James and I were travelling by train to Geneva. We were to participate in the prestigious International Congress on Espionage & Sabotage. Time on a train is ideal for leafing through conference materials.
Suddenly, I noticed that James was studying a figure that looked quite familiar to me.
``I didn’t know you dealt with spectroscopy,'' I said. ``I see, this is a Strontium L_3 edge as it appears in Electron Energy-Loss Spectroscopy. Wait a moment... I have a similar spectrum, but mine is slightly better calibrated.''
James glanced absent-mindedly at my image and became dumbfounded. A moment later, I observed a rather rare natural phenomenon - astonishment on his face.
``I am not involved in spectroscopy. My graph is the annual budget of NASA, since its inception. But your graph - if you say it is a particular spectrum - is essentially the same...''
However, rational thinking soon prevailed.

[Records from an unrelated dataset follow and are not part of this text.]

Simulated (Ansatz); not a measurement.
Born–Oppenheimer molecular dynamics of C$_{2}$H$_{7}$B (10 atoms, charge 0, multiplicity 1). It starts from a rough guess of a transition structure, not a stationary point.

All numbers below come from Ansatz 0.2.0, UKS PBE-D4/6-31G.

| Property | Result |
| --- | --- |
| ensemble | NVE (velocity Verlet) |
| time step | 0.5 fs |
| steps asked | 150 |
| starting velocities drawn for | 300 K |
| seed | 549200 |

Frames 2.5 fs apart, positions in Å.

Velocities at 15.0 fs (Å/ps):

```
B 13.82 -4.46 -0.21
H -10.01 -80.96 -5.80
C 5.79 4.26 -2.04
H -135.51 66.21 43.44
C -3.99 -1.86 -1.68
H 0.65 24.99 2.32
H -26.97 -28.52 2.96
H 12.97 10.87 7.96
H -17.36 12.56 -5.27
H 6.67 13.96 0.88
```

``I don’t think there is any hidden relation between excitations of atomic shells and the excitation of Americans about space. Most probably, it is just a coincidence,'' he said. ``The number of technical documents is growing exponentially. An enormous variety of combinations appears, and sooner or later even a very improbable parallelism may occur. It's like meteorites. Have you ever observed a meteorite falling?''
``Never.''
``Neither have I. And yet, every day several fall on Earth. If we were a community of only a thousand individuals, we would consider such events esoteric and therefore mythological. But we are several billion, and so we know precisely that meteorites exist. Who knows which other rare events would have to be acknowledged as real if our statistics were a million times larger...''
He fell silent, lost in thought.
``But such rare events do not affect the general picture. They are washed out after averaging over all available samples,'' I argued.
``Mostly,'' James agreed. ``But not always. We can easily imagine that a singular, rare, and unbelievable event dramatically changes an entire life and a global trend.''
``Black swan?''
``Exactly. By the way, PCA analysis offers a fine illustration of this point...'' ”
As there was still half an hour left before the terminal station, we quickly devised an example of a data distribution in which a single outlier completely overrode the PCA trend.
Why did this happen? Because PCA actually finds a line that fits all data points in the sense of minimal least squares. If a singular point lies far away from the others, its coordinates affect the result quadratically.
``It is a pity that Nassim Taleb The Black Swan: The Impact of the Highly Improbable is not participating in the congress,'' James commented. ``We could present him with a perfect example of his Black Swan.''
Still, we had no desire to live in Taleb’s Extremistan, and so we devised a simple workaround. With two additional lines of code, we disabled the influence of extremities. Namely, all data points lying outside a ±4σ range of the data variance were excluded from the PCA calculation.
We returned to our dull Mediocristan and enjoyed life again.
Disclaimer. We did not manipulate the data. We merely defined a reasonable range for calculating the PCA trend. It was, in fact, a very generous range; one would have to be exceptionally reckless to venture beyond it.
Nor did we completely ignore the extreme data point. After projection onto the line defined by the ``outlier-robust PCA,'' it exhibited rather civilized behaviour.
The Python codes can be found in the pdf version of this document: Full Text with Codes.
If you have any comments or suggestions, please email pavel@temdm.com ".
Posted February 8, 2026
Anonymus (February 27, 2026)
Pavel, do you really believe in all black-swan-garbage of this Gauss hater - Taleb?
Pavel (February 28, 2026)
Funny enough, I posed to James exactly the same question in the train.
"I? I am a follower of Nassim Taleb ???" -asked he surprised
and then smiled sarcastically –
"I am. Especially, I like his amazing discovery that 'Not every distribution is a Gaussian and not every Gaussian is a distribution…'"}